Last night for dinner, we had ‘Impossibly Easy Cheeseburger Pie’ – which would have been impossibly easy to prepare had I not flipped the dish upside down into the oven.
Just as the oven timer beeped, my husband’s gastrointestinal juices gearing up, I gripped the glass pie plate on either side with my ove-gloved hands and proceeded to do a spastic ground beef ballet. Time slowed down as it only can during inevitable and unavoidable catastrophe. I watched helplessly as the plate tilted at an ever-alarmingly steep angle and poured the eggy, cheesy, beefy crumbles down into the multifaceted cavity between the open oven door and hot oven floor.
My husband, on the phone with his parents, ran into the room to see what was the matter, alerted by my cries. I still can’t recall if what I said was appropriate for his parents, hanging in midair on the phone in his hand, to overhear. When he’d hung up and reentered the room, he asked how it happened – to which I do remember answering quite snippily that if I knew how it happened, I wouldn’t have let it happen. I said that I meant to do it, to spite him, to ruin the family dinner, that it was my intent all along. Yes, it was my grandest moment.

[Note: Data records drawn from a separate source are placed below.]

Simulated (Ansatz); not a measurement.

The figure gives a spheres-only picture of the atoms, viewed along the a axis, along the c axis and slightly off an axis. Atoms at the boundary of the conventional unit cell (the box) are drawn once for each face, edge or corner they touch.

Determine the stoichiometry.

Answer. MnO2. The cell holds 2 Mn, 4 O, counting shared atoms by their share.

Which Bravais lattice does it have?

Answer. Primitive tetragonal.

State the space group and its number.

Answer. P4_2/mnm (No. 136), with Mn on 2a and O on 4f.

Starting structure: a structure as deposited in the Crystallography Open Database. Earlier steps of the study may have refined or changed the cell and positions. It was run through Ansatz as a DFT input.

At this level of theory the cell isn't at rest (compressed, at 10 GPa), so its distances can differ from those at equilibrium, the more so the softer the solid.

You see, it never really was about the impossibly irritating cheeseburger pie. I knew when I gripped it, my hold was tenuous at best. I was already floating off on some negative tangent as we’d traipsed the troop into the school gymnasium to vote. The kids flitting about on the periphery, drawing the dirty looks of the board of canvassers representative, didn’t help. My rotors, failing brakes, something squeaking all day as I drove down the road didn’t help. Money troubles and a possible looming lay-off didn’t help. The greasy mess congealed to the bottom of my stove was just the icing on an already slimy cake.
After I winged a plastic spatula just to the right of him, he thumped a couple of walls, I lied down on the bathroom floor for a good cry (all while the kids played doorbell ditch on their own home) – I set to cleaning the stove. I’m not sure I’ll ever want to prepare or eat this dish again. I discovered places in my stove I never knew existed – just wide enough to allow a chunk of mangled food in and just small enough to prevent my fingers to take it out.
The good thing about this all-around disgusting evolution is that my oven is now clean! It is ready for the onslaught of Thanksgiving like it never would have been had I not spilled food all over its-hotter-than-a-spilled-pie-plate-of-ooze insides. And that’s about the only good thing. I’m not proud of my behavior. None of the issues precipitating the great pie-plate debate of ’14 were resolved. I still feel pretty mushy about the whole thing.
If only it was as impossibly easy to wipe away the grime of our lives.
“If only it was as impossibly easy to wipe away the grime of our lives.”
As I stood in line to vote yesterday, wobbling against my walker as my arthritic knees complained in protest, I was thinking pretty much the same thing.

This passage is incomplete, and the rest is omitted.